As I deftly sidestep the metaphysical question concerning the bounds of that society determining morals, I pose the question: Is speeding down the street in front of Rebecca's house really (bold, itallicized) wrong?
Perhaps that law limiting the speed to 25 is out of touch with the current morals of society? We must remember that the essence of our democracy is the ability to change (ammend) our laws to better reflect the values of society (it is important enough to put in the constitution). Maybe, it's time we raise the speed limit on Rebecca's street. Certainly, she'd be able to rest her voice when that occurs, the pizza company would be saved some angry phone calls, and the police could concentrate on lowering the city's murder rate.

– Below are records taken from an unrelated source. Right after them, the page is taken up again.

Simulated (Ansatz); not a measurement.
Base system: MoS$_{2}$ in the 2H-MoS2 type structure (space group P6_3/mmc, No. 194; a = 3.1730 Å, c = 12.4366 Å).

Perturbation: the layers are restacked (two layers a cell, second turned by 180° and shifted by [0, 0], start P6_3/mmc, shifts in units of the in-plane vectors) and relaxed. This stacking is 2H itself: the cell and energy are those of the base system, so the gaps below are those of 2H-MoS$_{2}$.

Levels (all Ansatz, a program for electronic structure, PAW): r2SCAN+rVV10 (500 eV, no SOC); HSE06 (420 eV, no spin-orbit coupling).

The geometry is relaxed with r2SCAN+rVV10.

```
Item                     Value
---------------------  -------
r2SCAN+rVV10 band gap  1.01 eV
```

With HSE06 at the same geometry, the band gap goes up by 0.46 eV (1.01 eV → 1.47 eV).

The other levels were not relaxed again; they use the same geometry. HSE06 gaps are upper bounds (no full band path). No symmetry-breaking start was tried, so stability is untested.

Posted by: Otto | September 10, 2007 at 10:11 PM
Well, considering speed limit laws are also based on equations such as how many driveways or other side streets open onto a particular thoroughfare, you should be driving about 4 mph down my street.
These social contracts don't exist in a void. I keep up my end of the deal. I don't flagrantly back out of my driveway right in front of their cars, purposely aiming for smashing their radiators into their laps. I don't toss my garden rake through their windshields like an African hunting spear.
Laws do not simply reflect who we are. Laws adjust the lighting, Windex the glass and tilt the mirror to give us an image of what we can be at our socially constructive best. Frankly, given our latest local murder, I'm not going to be in favor of adjusting our laws to reflect the suspect's current morality. Driving fast seems to be what society wants to do, therefore raise the speed limit on Rebecca's street = Smashing child molesters' dangly bits in a waffle iron seems to be what Rebecca wants to do, therefore change the assault laws. Perhaps not.
(Yes, yes, "Rebecca" does not constitute society. But I doubt I'm alone in that sentiment.)
There is the whole difference of proscriptive and prescriptive law, too. That's for tomorrow, class.
Posted by: Rebecca | September 11, 2007 at 08:46 AM
Well, when this was a problem for me with motorcycles revving their way down my quaint tree-lined street in Brooklyn, NY, I fantasized about two options. 1) Set a booby trap for them involving a thick rope tied across the street; 2) throw rotten eggs at them. I never did either one, because #1 might result in an inadvertent decapitation and manslaughter charge; and my bad aim would have inhibited the success of #2. However, I did let the eggs rot in my fridge, just in case. When I moved out, they were a year old. I left them there.
Posted by: Megan | September 11, 2007 at 04:05 PM
I suggest you video tape them and submit the tape to WTOL, they should be more than happy to run a segment on it. Bulleted. lol
Also, water balloons. Shiny SUV's require lots of car washes. And I said waterballoons instead of paintballs because I'm spuuritial too.